Potential presidential candidate and renowned budgetary hole-blower Gov. Scott Walker (R-Wisc.) sent the media into a tizzy over the weekend after Robert Costa and Dan Balz of The Washington Post asked if he thinks President Obama is a Christian. He replied, “I don’t know.” After the interview, a Walker spokesperson called the Post to say, “Of course the governor thinks the president is a Christian,” and explained that Walker was trying to shy away from “gotcha questions,” which apparently also include inquiries into his views on foreign policy and the theory of evolution.
As someone with 2016 aspirations, Walker certainly bungled his response. While his initial declaration of ignorance might play well on the fringes of the GOP, it’s also a signal to the rest of the party that Walker isn’t ready yet.
But as someone without 2016 aspirations, I find myself utterly incapable of believing that Obama is really a Christian, or an adherent of any religion for that matter, which is why — and I can’t believe I’m saying this — I actually agree with Erick Erickson when he says,
I don’t think Barack Obama is a Christian. He certainly is not one in any meaningful way.
— Erick Erickson (@EWErickson) February 22, 2015
Of course, Erickson considers this a knock against Obama and I do not. Earlier this month when discussing the president’s faith, Erickson argued that Obama isn’t a Christian in part because he’s hinted that Jesus may not be the only path to heaven. Erickson is correct, as (mainstream) Christian theology teaches that the only way to salvation is by believing that Jesus died on the cross for the sins of humankind.

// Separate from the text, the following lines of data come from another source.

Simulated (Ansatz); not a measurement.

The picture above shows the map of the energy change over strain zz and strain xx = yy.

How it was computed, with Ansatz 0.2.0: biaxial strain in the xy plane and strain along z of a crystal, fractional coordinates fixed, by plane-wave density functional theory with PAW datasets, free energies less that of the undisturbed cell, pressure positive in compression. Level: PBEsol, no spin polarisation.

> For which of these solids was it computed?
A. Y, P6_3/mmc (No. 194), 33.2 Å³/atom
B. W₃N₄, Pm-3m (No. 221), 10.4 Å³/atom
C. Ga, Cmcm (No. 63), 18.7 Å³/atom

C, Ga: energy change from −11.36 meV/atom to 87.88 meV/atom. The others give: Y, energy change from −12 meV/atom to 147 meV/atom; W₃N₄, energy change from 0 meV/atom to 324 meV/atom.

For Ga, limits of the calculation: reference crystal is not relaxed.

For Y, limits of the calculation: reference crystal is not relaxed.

It’s true that while running for president Obama said he believes “in the redemptive death and resurrection of Jesus Christ” in an answer that seemed more rehearsed than sincere, but it would be downright fatuous for anyone to take his word for it. Obama is after all a politician, and no one is more of a politician than a serious contender for president, who even in the 21st century must profess a deep faith in Jesus, or at least something. Recall too, Obama “affirmed” his Christian faith in the same 2008 campaign in which he said he opposed same-sex marriage — a position that this month was revealed as bullshit by former top aide David Axelrod.
It’s also true that Obama has and continues to attend church on occasion. Most notably he belonged to Trinity United Church of Christ where he listened to fiery and occasionally ludicrous sermons by the infamous Rev. Jeremiah Wright. But as an ambitious young man with political aspirations on the predominantly black and religious South Side of Chicago, Obama was surely aware of the necessity of making a show of religious faith at the very least.
Obama’s alleged Christianity would also be something of an anomaly. For one thing, neither of his parents were Christians, or even particularly religious. His father, though absent for most of his son’s life, was an atheist. As for his mother, based on what Obama wrote in Dreams From My Father and The Audacity Hope, and the words of his maternal half-sister, his mother might best be described as spiritual but not religious. According to Obama she was a “witness for secular humanism.”
As a person with irreligious parents, it would be unusual that Obama would become more religious than they, especially considering Obama’s elevated level of intelligence and his advanced degree (from Harvard, no less) because statistically, these tend to have negative correlations with religiosity.
While some liberals will view Walker’s professed ignorance and Erickson’s bold claim about Obama’s faith as still more attempts to paint the president as the Other (which could certainly be a motivator), their indignation is misplaced. The proper response to people who claim that Obama isn’t Christian isn’t to cry foul, point to instances where Obama has asserted his Christian faith, and assure everyone that he is indeed a Christian.
Instead, the best reaction is to ask, “So what?”